1st Query
I'm not sure about the cmd syntax, but you can use the java api itself after the job completion. eg :
job.waitForCompletion(false);
if(job.isSuccessful()){
System.out.println("completionTime :"
+ (job.getFinishTime() - job.getStartTime())/1000 + "s");
}
2nd Query
It will effect the job performance. Because now the job won't be able take advantage of locality
of data as much as it would when the replication factor was 3. Data have to be transferred to taskTrackers where slots are available, thus ending up in more network IO & degraded performance.
3rd Query
The number of mappers is always equal to the number of input spits. The orthodox way is to write a custom InputFormat
which spilts the data file based on the specified criteria. Say you have a 1GB file & you want 5 mappers, just let the InputFormat
to do spilts on 200MB (which will consume more
than 3 blocks on default 64 MB block size).

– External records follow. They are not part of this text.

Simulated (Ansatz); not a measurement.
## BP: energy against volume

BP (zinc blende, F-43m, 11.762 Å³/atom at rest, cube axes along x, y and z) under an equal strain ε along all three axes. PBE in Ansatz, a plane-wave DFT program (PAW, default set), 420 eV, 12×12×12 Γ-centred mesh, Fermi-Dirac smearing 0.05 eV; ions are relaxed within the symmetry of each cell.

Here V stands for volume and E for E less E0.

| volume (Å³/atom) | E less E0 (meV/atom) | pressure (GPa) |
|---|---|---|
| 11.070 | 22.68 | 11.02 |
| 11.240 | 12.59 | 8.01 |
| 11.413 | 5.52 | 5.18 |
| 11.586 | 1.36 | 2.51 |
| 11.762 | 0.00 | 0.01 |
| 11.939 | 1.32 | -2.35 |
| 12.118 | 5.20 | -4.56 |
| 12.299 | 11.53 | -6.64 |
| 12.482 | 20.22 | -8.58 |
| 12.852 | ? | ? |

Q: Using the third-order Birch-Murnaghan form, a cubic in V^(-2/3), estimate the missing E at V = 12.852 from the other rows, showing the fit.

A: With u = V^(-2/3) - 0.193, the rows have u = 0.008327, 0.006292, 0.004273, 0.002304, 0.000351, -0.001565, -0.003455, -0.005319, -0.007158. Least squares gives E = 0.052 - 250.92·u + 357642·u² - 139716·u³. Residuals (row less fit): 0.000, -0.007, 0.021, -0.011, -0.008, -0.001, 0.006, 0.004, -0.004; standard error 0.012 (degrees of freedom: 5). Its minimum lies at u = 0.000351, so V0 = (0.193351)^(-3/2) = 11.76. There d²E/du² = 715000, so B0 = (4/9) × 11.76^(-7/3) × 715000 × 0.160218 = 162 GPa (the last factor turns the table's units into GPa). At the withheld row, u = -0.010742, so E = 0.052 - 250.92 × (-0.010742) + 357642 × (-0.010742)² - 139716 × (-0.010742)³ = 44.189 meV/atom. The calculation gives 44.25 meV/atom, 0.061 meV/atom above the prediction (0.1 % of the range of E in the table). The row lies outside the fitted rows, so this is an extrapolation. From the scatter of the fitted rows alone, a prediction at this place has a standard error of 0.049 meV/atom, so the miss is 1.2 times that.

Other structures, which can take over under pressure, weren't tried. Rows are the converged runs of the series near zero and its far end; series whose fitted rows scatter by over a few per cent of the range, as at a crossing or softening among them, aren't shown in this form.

On the other hand, use the default InputFormat and split the file manually to the number of mappers you want before submitting the job. For this the constraint is that each sub-file should have a size less than or equal to the block size. So for 5 mappers you can use upto a total 5*64=320MB fileSize.
The third way to change blocksize can solve the issue without these troubles but is not advisable at all. Because it requires the cluster restart each time.
UPDATE
The easiest, and most probably the best solution for 3rd query is to use the mapred.max.split.size
configurations per job basis. To run 5 maps for a 1GB file, before job submission do something like :
conf.set("mapred.max.split.size", "209715200"); // 200*1024^2 bytes
Pretty simple, ha. And again there is another property mapred.min.split.size
, still I'm confused a bit about its use. This SE post may help you in this regard.
Instead you may also take advantage of the -D
option when running the job. eg :
hadoop jar job.jar com.test.Main -Dmapred.map.max.split.size=209715200
NB : These properties get deprecated in Hadoop 2.5.0. Have a look if are using it.